Reminds me of Quicktime VR. Does anyone remember Quicktime VR? I mean...we had this tech... in the early 90s.
Now I have the nightmares again. (I got to implement spherical projections in realtime on a Pentium 90. It's... an interesting problem. Yeah. That's what I'll call it)

But yes, we had it. We had VR helmets, too. Consumer-grade. Remember the VFX-1? (https://en.wikipedia.org/wiki/VFX1_Headgear)

But this time, VR is going to be different. Honest.

That is correct.

Sometime in the future, consumers will have software that can turn 2D images into simulated 3D [0]. It's still in dev mode right now, though.

[0] https://www.youtube.com/watch?v=Oie1ZXWceqM

Yeah, and there are some other in-dev camera rigs that use multiple cameras plus software interpolation to simulate 3d as well.

The thing that's most intriguing to me are the experiments using multiple depth cameras set up around a space and using software to build a live, 3d model and overlay the video data as a texture on top of the models. It's all very rudimentary and low-res at the moment but it's the sort of thing that can eventually become 3d/VR telepresence and that just strikes me as awesome.

That video is extremely impressive! Colour me excited
I'm very new to this sort of thing, but it seems like "stereoscopic video" isn't nearly as common as I expected it to be. 2D panoramas seem to be very much the norm. I'm not sure if this is down to production difficulty, delivery difficult or stereoscopy just not being impressive enough.
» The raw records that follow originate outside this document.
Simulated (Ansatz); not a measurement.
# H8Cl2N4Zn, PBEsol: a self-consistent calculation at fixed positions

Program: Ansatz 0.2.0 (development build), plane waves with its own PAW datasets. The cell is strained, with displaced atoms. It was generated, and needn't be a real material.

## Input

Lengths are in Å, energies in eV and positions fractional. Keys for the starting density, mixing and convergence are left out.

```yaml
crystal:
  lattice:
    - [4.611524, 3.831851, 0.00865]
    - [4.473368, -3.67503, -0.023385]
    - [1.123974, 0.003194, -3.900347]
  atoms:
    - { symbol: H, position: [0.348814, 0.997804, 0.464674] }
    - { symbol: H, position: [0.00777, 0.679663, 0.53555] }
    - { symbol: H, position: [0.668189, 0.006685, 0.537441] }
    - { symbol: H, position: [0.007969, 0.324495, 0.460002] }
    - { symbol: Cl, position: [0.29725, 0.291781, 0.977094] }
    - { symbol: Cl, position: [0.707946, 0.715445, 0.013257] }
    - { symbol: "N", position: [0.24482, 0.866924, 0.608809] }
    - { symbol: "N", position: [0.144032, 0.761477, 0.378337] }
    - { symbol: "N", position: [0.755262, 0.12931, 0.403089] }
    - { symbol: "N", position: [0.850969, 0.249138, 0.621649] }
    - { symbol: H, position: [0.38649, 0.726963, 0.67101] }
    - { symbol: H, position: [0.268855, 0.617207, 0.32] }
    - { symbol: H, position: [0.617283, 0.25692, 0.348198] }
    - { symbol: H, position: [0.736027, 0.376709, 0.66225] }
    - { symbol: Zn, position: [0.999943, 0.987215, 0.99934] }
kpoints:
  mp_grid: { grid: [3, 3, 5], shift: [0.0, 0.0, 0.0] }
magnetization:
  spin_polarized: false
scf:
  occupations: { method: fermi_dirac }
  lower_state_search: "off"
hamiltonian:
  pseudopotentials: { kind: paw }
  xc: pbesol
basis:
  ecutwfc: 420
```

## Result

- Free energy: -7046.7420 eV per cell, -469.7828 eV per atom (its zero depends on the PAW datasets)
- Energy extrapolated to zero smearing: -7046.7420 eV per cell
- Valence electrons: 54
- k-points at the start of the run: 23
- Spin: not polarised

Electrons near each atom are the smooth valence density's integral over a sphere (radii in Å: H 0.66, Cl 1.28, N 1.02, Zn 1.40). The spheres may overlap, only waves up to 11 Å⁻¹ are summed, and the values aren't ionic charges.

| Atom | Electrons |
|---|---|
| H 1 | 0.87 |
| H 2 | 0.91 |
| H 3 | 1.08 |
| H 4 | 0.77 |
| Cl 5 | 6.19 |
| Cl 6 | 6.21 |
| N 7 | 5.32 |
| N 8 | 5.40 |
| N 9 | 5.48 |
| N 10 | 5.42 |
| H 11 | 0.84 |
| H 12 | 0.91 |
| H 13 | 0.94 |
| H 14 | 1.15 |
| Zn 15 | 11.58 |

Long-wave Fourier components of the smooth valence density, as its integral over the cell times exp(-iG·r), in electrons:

One thing is that it seems to me that anything that's recorded by a camera (rather than rendered in realtime) is going to be "wrong" once you tilt your head, as your eyes are now on top of each other rather than next to each other.

Yup. The Ricoh Theta S captures spherical panoramas. The VR terminology is just overselling it. Neat idea though. It would be cool if there was a sonic component.
I think you're on to something. Say we record monaural audio with directional mics on/beside each cam, then encode and compress each stream, allowing for realtime stereo mixing during playback determined by view angle. Add a compass, accelerometer, gyro to track orientation. Couldn't we then achieve the desired effect and even simulate spatial audio effects, 6DoF movement in scene, blend UI sounds and add 3D sound to the environment? AR anyone? With a small peripheral you could emit a few chirps at diff frequencies and measure them using same mic rig to create a virtual map of the environment's acoustic characteristics and use it to render sound effects for composite elements, generated UI, nav feedback, similar to the way image based lighting is used today to make artificially generated objects appear as if they were really present in the scene.

Sounds like a good open hardware/software project but I'm short on cameras and mics for something like that. Anyone see potential there?

Combine with laser rangers and filters for their wavelength on the cams, and you can sample 3d point cloud data too and render the environment as a 3D (4D) scene, use it for composite reference, or slap a small LiDAR scanner under the whole thing for precise measurement.